China unveils new leadership line-up, no obvious Xi successor

FAN Editor
Chinese President Xi Jinping and former Chinese president Jiang Zemin are seen during the closing session of the 19th National Congress of the Communist Party of China at the Great Hall of the People, in Beijing
Chinese President Xi Jinping (L) and former Chinese President Jiang Zemin are seen during the closing session of the 19th National Congress of the Communist Party of China at the Great Hall of the People, in Beijing, China October 24, 2017. REUTERS/Jason Lee TPX IMAGES OF THE DAY

October 25, 2017

By Ben Blanchard and Benjamin Kang Lim

BEIJING (Reuters) – China’s Communist Party revealed its new leadership helmed by President Xi Jinping on Wednesday, breaking with recent precedent by failing to include a clear successor to the president among the seven-man line-up.

Apart from Xi, Premier Li Keqiang was the only one to retain his spot amid sweeping changes on the Politburo Standing Committee, the height of power in the world’s second-largest economy.

Li Zhanshu, Wang Yang, Wang Huning, Zhao Leji and Han Zheng were promoted, replacing five retiring members including anti-corruption chief Wang Qishan, a key Xi ally. All seven are in their 60s, and for the first time no Standing Committee member will have been born before the 1949 Communist revolution.

Guangdong party secretary Hu Chunhua and Chongqing party boss Chen Miner had been previously seen as prominent contenders to succeed Xi among the party’s so-called sixth generation of leaders but were not included in the Standing Committee. Instead, both were named to the wider 25-member Politburo, a rung below the Standing Committee.

Xi and Li were first promoted to the Standing Committee at the 17th Party Congress in 2007, in a clear signal that the pair would succeed Hu Jintao and Wen Jiabao and occupy the top two offices, as transpired five years later.

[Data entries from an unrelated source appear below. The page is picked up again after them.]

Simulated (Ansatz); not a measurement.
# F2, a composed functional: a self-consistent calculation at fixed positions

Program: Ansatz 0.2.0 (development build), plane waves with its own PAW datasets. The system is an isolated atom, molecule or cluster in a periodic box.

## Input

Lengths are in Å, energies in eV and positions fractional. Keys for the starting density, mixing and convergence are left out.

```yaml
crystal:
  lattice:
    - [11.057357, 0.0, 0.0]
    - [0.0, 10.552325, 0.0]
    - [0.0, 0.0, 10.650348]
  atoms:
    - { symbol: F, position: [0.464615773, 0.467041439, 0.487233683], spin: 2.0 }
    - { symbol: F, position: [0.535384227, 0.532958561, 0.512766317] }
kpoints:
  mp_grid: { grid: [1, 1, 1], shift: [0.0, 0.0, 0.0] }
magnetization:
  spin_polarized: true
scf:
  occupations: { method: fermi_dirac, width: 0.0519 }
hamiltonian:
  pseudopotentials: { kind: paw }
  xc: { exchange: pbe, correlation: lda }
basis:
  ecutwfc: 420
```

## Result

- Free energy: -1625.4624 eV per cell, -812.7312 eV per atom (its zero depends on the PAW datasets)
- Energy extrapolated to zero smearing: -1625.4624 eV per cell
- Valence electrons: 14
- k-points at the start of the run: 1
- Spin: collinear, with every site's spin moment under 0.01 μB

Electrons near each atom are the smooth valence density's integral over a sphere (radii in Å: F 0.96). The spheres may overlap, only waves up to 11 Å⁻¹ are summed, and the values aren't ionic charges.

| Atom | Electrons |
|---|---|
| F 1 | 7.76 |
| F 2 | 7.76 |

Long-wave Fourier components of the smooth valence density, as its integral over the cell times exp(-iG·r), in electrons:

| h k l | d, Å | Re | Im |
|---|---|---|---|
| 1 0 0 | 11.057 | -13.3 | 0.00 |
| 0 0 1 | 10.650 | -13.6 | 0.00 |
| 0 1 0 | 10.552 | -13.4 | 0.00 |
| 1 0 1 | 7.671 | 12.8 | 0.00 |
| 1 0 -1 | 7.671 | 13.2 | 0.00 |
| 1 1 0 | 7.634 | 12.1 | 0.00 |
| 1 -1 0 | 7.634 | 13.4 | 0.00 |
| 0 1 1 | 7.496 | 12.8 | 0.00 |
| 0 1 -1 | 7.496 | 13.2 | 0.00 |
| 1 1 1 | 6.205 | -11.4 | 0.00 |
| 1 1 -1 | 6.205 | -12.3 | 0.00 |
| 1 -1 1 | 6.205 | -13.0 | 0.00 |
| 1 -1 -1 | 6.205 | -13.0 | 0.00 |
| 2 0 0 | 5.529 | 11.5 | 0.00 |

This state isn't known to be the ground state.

But Sun Zhengcai, another sixth-generation contender, was abruptly removed from his post as Chongqing party secretary in July, signaling the likelihood Xi would delay naming a successor and adding to speculation that Xi could seek to stay on in some capacity beyond the end of his second term in 2022.

Li Zhanshu, who is considered the closest to Xi among those newly promoted, will likely head China’s largely rubber stamp parliament, analysts and sources have said, having held a chief-of-staff style role as head of the party’s General Office.

The parliament position will be formally decided at the annual meeting of parliament in March.

Zhao Leji, the head of the party’s Organisation Department which oversees personnel decisions, replaces Wang Qishan as head of the Central Commission for Discipline Inspection after being named on the anti-graft body’s list of members on Tuesday.

A new Central Military Commission was also announced. Xu Qiliang stayed on as one of its two vice chairmen, while Zhang Youxia, who is close to Xi, was named its other vice chairman.